Opened 7 years ago

Closed 7 years ago

#1076 closed help (fixed)

Running UKV in HECToR - mpirun: not found

Reported by: oma Owned by: um_support
Component: UM Model Keywords: mpirun
Cc: Platform: HECToR
UM Version: 7.3

Description

Hello,

I am trying to run a UKV job in HECToR (username: oma, job:xiofa) but the following error appears:

*********************************************************
UM Executable : /work/n02/n02/oma/xiofb/bin/UM7.3_UKV_PS22.exe
*********************************************************


/work/n02/n02/oma/xiofa/bin/qsexecute[982]: mpirun: not found [No such file or directory]
xiofa: Run failed
*****************************************************************
   Ending script   :   qsexecute
   Completion code :   127
   Completion time :   Mon Jun  3 16:00:09 BST 2013
*****************************************************************

The job is a copy of the UMUI job xerif, and I compiled the model with a copy of the UMUI job xerig.
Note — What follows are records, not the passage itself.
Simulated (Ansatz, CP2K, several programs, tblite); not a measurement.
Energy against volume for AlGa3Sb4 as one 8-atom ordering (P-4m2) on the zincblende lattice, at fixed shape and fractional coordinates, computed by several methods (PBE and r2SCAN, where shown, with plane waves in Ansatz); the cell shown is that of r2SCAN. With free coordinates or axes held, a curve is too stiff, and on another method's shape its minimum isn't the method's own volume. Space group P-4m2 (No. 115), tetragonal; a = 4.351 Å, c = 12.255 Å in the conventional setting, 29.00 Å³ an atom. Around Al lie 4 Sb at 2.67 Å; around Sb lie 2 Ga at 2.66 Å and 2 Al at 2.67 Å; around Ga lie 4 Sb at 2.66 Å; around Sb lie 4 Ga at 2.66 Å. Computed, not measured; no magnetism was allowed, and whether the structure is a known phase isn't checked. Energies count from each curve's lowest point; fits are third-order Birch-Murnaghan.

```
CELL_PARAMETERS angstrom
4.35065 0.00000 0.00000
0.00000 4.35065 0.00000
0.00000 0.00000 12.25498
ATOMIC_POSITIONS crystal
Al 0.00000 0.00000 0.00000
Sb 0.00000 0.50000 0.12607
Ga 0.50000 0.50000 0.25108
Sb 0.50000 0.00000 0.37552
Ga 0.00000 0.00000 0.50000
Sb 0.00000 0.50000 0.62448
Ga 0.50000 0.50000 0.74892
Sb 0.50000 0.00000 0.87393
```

I was reading in another ticket that the problem might be in the call to mpirun instead of aprun to do the parallel job, but I have no idea on how to correct this. Therefore, any help would be much appreciated.

Thanks,

Oscar

Change History (11)

comment:1 Changed 7 years ago by willie

Hi Oscar,

I don't get this problem. Check your .profile contains the following

UMDIR=/work/n02/n02/hum
TARGET_MC=cce

export VN=7.3


# Setup UM variables

if [ -f $HOME/.umsetvars_$VN ]
then
  . $HOME/.umsetvars_$VN
else
  . $UMDIR/vn$VN/$TARGET_MC/scripts/.umsetvars_$VN
fi
:
:
. $UMDIR/bin/loadcomp
loadcomp $TARGET_MC

My version failed due to "Wrong number of atmospheric prognostic fields", so you should reconfigure the start dump.

Regards,

Willie

comment:2 Changed 7 years ago by oma

Hi Willie,

I've modified my .profile file to look like yours but I still get the same error. When I request reconfiguration I get a similar error but at the reconfiguration step (See below). Apparently mpirun cannot be found…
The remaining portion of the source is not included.